By the late fifties, the electricians at Canley had devised a system whereby when car shells came from Liverpool they were hoisted by crane onto what was called skids, on the second floor. We then took charge with an electric panel in the basement of the building, among the stores. The track was on the ground floor, constantly on the move, each worker had a time limit to fit his piece.
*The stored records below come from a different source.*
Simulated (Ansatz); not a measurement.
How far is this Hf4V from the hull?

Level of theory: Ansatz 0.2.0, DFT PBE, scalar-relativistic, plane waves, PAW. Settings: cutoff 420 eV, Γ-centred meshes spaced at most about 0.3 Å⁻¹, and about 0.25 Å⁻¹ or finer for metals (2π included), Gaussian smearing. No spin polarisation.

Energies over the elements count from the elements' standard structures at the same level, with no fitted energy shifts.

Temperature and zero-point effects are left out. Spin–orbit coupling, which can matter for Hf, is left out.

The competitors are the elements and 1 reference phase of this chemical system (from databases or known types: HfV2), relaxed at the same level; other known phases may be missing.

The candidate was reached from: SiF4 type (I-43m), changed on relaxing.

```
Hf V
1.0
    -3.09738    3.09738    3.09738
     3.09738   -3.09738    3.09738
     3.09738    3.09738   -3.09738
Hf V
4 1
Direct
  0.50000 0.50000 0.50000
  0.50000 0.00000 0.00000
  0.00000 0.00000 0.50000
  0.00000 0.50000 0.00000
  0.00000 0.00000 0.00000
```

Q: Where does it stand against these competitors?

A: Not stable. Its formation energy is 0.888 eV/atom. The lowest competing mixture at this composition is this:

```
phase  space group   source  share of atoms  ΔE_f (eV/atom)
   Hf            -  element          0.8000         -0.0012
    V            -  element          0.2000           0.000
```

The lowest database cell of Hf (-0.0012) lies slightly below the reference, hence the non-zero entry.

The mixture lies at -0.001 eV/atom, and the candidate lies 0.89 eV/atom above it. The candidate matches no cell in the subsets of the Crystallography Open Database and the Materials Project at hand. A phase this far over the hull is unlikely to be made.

Now my job with a couple of colleagues was to place the shells on the track from the floor above in a sequence that allowed the worker to complete his job. We could not place two overdrives to follow each other, or two Spitfires together. There were many snags, we had to have the cars in order, about twenty cars in front of the track to allow our typists to type the sequence for all depts to have the necessary parts in order. Also the sheets the girls typed out, only a little ‘o’ was typed above the car to denote an overdrive car, if she missed typing such then the car got the wrong engine fitted etc, and there was many things to sort out, disc brakes or drum brakes, left hand or right hand steering, so it ran on fine timing.
The whole of the second floor of the factory was like a giant rail siding. When a body shell was placed on the skids, we then with our electric panel moved it along the track into side bays, so my colleague would move a Spitfire onto the main track and I would move a Herald from its bay onto the track behind it, and my other colleague would move another shell behind that and so forth. We passed this knowledge to the typist so they had the sequence, each sheet of about a dozen or so cars was then run off and distributed to all stores etc. But every foreign country sent engineers and experts to see this and ask questions, went home, copied our methods, and that put us out of business long term.
Two guys came in one day, one stayed with the bosses keeping them talking, the other one came over to us, pumped us with questions, which we answered. As he left he gave us each a card, said to get in touch with him in about three months time and he would offer us a top class job. The card read ‘General Manager of General Motors USA’.
This giant panel was about 16′ long and 4′ high, full of lights and numbers and buttons etc and devised and built by Coventry guys.